For all the talk about slowing growth, China's oil demand didn't fare too dismally last year. It likely remained stable at around 3%, even as the government doggedly pursued reform and rebalancing in favor of accelerated GDP numbers.
Yet the fact remains that analyzing oil demand in China is often a stab in the dark based on scant data. Unlike many other major consumers that release actual consumption data, China's statistics offer no such transparency.
Oil product sales figures are not available on a national level, while inventory data is deemed a state secret and not released. Even refining capacity is often a moving target.
Therefore, most China watchers usually rely on apparent demand figures, calculated by adding net oil product imports to refinery throughput–both of which are official data–but which ignore any inventory changes. However, this can have a major impact on demand, particularly when growth has slowed compared to a decade ago. It even contracted year-on-year in certain months last year.
Platts estimates China's apparent oil demand to have grown 3% from January to November — the latest data available — to an average 9.81 million b/d. However, based on some analyst estimates, China's oil product stocks had fallen to the lowest level in a year at the end of November, suggesting that some real consumption was not captured in apparent demand figures.
In particular, gasoil apparent demand over January to November contracted by 0.2% year on year to an average 3.5 million b/d. But during the same period, commercial gasoil stocks fell nearly 12%, according to estimates based on monthly polls done by the Xinhua-run China Oil, Gas and Petrochemical newsletter. An inventory draw of that magnitude would appear to show more robust demand.

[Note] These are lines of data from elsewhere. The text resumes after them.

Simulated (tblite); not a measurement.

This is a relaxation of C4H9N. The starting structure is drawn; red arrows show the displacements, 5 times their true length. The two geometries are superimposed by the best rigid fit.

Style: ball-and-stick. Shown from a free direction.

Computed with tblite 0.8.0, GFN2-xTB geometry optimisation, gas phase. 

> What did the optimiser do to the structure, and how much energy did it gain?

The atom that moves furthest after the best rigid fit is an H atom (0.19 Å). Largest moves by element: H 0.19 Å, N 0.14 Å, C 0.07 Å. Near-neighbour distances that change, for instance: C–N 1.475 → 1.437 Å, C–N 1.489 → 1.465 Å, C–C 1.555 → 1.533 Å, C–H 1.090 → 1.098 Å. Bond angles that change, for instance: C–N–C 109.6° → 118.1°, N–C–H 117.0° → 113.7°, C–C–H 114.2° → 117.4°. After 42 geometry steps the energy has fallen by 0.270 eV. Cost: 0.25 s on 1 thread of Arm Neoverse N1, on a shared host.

The issue of China's "missing' barrels was underscored last year when the International Energy Agency said it would take into account inventory data–whether obtained officially or anecdotally–in its calculation of China's oil demand.
Last year, there also emerged a new trend: significant biodiesel imports, a consequence of a consumption tax holiday granted to importers. Traders seized on this cost advantage and brought in large amounts of what they called biodiesel — in many cases with only a minimum 3% biofuel content — from Southeast Asia, and which they sold as conventional gasoil in the domestic market.
Beijing-based consultancy 3E estimates China's biodiesel import last year to have hit 1.5 million mt, compared with just 200,000 mt-300,000 mt in previous years. But tax authorities have since cottoned to those import numbers, and last month extended the existing Yuan 941/mt ($155/mt) consumption tax on gasoil to biodiesel, which likely means these imports are unlikely to be sustained this year.
Given the stagnant growth in gasoil witnessed last year, and its importance in the economy, there is room for upside in 2014. Overall, the prognosis this year is similar to 2013, with oil demand growth plodding along at 3%-4%.
But set against the backdrop of re-emerging OECD oil demand—particularly in the US–as well as an increasing shift in focus to other economies such as Indonesia, Thailand, Vietnam and the Philippines to prop up Asian demand growth, China's importance as a contributor to global growth could fade.